Joanna van Son is a fine artist based in London. Van Son was born in Oman to Venezuelan/Irish and Dutch parents, and grew up in China, Russia, and the UK. Van Son commenced her current artistic practice while studying architecture at the Bartlett.
Exploring the female figure inside and out – her earliest studies were critically ambivalent self-portraits – her paintings and drawings distort the familiar spatial qualities of the human body, paying particular attention to the material and symbolic textures and sensitivities of the skin. It is all a study of belonging and inhabitation unfolding as an open-ended thought process that perverts a context’s conditions through fragments of longing figures that straddle between imagined and observed depictions in her studio and from her recollection. Her motive to understanding belonging is driven by the friction between drawing and painting in the act of figmenting circumstance from a figure itself. The figure is always already there.
From a young age, van Son was attracted to the intensity of bodily representations in Baroque art, taking particular interest in paintings by the master Caravaggio and the dynamism he brought forth through candlelight. Recognising the dynamic quality of figurations in Caravaggio’s as well as the contemporary artist Cecily Brown’s paintings, van Son developed a vital appreciation for process in her work.

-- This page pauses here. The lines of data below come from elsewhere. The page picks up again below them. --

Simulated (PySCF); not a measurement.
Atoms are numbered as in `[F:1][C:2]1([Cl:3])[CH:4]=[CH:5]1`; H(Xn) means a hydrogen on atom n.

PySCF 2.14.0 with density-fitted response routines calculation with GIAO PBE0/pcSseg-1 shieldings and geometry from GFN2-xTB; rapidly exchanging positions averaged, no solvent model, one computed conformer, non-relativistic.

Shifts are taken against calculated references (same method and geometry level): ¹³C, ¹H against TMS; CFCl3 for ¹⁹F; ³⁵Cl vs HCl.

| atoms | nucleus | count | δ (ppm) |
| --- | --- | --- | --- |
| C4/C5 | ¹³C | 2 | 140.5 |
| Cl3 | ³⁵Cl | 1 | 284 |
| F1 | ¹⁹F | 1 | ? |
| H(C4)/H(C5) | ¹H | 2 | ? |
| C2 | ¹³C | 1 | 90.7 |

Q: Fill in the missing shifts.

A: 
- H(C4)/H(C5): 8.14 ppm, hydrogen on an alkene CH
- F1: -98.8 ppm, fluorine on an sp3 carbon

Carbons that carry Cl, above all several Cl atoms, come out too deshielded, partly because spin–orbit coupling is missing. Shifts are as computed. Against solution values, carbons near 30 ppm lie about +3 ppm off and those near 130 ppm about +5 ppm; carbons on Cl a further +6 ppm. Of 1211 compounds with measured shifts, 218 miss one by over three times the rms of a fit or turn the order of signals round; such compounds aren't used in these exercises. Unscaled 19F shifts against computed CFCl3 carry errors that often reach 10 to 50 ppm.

She paints on thin unprimed cotton canvases nailed to the plaster walls of her studio. Once complete, each canvas is peeled off the wall and stretched onto a wooden frame. This unique practice exposes all the strokes and steps she has made, while also leaving a positive imprint, a trace, on the wall, which becomes the site of an extraordinary palimpsest that fragments and thickens over time.
Ultimately, her fascination is with the playfully-violent grey zones of reality-making that are made visible by the practices of art and architecture. Van Son draws upon her engagement with both disciplines to paint the ‘forces’ that lie beneath meaning and affect and give them their structure, revealing the often-occluded processes that constitute belonging as well as its point of disconnect.